The C by GE Sol light looks futuristic but doesn’t need Alexa

My room looks infinitely cooler when lit by a glowing smart ring, but I don’t need or want my fashionable lamp to include Amazon’s Alexa assistant. I’ve been testing the C by GE Sol light for the past few months and have grown attached to it. It’s a large glowing ring with a built-in microphone and speaker for playing music and controlling Alexa.

I genuinely enjoy having the Sol in my room and would recommend it as a light. It features both a bright white and nighttime yellow mode, similar to Apple’s Night Shift. But I wish the lamp was cheaper and that GE had neglected to include Alexa, as the voice controls make no sense and are more cumbersome to use than the company’s C by GE companion iOS / Android app. The physical buttons are easier to use, too. In short: we don’t need Alexa in this connected gadget.

Here’s the good: users can preprogram lighting scenarios for the Sol, like “bedtime,” “wake up,” or “movie time,” in the event that you want a yellow glow at night and a bright white light in the morning or the light off completely for a movie. These go-to icons are mildly useful, although I mostly used the light at night because my room gets sunlight during the day. The glowing ring by itself is sufficient to light a room and looks good, but you can amplify the Sol experience by turning on the lamp’s interior lights, which convey information like the time of day, whether the Alexa mic is off, and the time left on a timer.

Red and blue light tell the time, with the blue light representing the hour hand and the red representing the minute. I didn’t get how to read it at first, and honestly, I still don’t fully understand or use it, but the red and blue at least make the lamp look more futuristic. But with that said, you have to manually turn the clock on and off in the lamp’s app, meaning that even if you turn the Sol off, the clock stays lit.

Setting up the Sol was relatively painless. You have to pair it to your home Wi-Fi and then enable the C by GE skill on Amazon’s Alexa app. The steps were simple, and I’ve had no issues reconnecting to the device, even if I unplug it. I realize the power cord looks atrocious in these photos, by the way, and I’m sure I could have done a better job at hiding it, although I don’t readily have an idea of how I’d do it.

I don’t have many complaints with the light, but it costs too much for what it is. It sells for $150 through GE’s website. For comparison, an Amazon Echo Dot costs $29.99, and a starter pack of two Philips Hue bulbs and a hub costs $70. (These two products together cost less than the Sol.) You could also get a better-sounding full-size Echo and the Hue bulbs for $170. This would be a better move. I don’t think the unique Sol design warrants more money, especially considering its Alexa features aren’t as built out.

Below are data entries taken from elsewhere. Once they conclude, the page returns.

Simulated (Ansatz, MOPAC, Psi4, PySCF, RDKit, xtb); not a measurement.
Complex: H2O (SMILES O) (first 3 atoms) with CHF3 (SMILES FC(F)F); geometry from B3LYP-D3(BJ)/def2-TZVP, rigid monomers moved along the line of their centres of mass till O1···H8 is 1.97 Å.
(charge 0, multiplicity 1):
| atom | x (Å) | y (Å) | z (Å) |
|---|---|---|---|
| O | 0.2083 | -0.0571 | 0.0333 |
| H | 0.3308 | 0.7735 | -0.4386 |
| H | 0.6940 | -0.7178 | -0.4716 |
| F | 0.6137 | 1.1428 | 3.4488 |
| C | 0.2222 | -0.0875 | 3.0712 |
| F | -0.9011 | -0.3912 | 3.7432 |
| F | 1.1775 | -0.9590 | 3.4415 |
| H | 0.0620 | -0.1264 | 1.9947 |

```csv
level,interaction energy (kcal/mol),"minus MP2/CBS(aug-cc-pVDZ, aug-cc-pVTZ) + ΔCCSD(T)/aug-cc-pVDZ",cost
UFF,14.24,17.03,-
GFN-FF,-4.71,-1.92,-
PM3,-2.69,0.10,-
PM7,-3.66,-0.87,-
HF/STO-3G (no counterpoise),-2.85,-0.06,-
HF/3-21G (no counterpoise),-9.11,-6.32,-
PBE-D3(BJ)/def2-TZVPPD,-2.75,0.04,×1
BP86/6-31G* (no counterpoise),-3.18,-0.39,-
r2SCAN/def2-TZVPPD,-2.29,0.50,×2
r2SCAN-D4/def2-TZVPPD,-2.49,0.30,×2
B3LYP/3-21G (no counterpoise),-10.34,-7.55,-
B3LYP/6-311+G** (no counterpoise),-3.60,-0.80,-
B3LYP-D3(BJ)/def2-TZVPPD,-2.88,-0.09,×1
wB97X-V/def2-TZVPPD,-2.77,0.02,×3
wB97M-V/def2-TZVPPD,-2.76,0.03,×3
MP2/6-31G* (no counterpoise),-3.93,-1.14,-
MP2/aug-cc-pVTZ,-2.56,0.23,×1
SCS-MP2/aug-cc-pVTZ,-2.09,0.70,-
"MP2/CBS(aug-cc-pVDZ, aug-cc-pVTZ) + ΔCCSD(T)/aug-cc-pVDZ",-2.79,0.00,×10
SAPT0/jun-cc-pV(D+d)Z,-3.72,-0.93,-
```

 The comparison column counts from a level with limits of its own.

Alexa presents the critical problem with the Sol, despite being the lamp’s main selling point. The assistant can’t play music from Spotify, and when it plays music off Amazon, it sounds atrocious. It’s both muddled and blown-out. While voice content sounds okay, Alexa can’t register commands if the volume is too high. I’ve ended up shouting as loudly as possible in an effort to get the Sol to shut up. Also, good luck if you’re hoping to control the light through Alexa. The voice commands are difficult to use, particularly if you want to adjust the lamp’s brightness.

Here’s a screenshot from GE’s FAQ page on the voice controls. The instructions looks more like equations than commands to say aloud.

GE

The percentages are where the commands get particularly difficult. I have no idea what my desired brightness percentage is because the app, which you can see below, assigns brightness a number, not a percentage. Also, I don’t think in brightness percentages? But regardless, these commands aren’t intuitive, and when I find voice-enabled gadgets annoying to use, I resort back to their respective apps. You might figure out what brightness you like and then constantly reference it, but I still prefer going to my iOS app and making adjustments.

GE could have created a cool smart light without Alexa, and I probably would have recommended it. I don’t need my lamp to be a speaker. My speakers already do a good job at being speakers. I’m hoping GE strips the light of Alexa, adds a few more color lighting options, and lowers the price, because I’d absolutely buy a Sol in that case.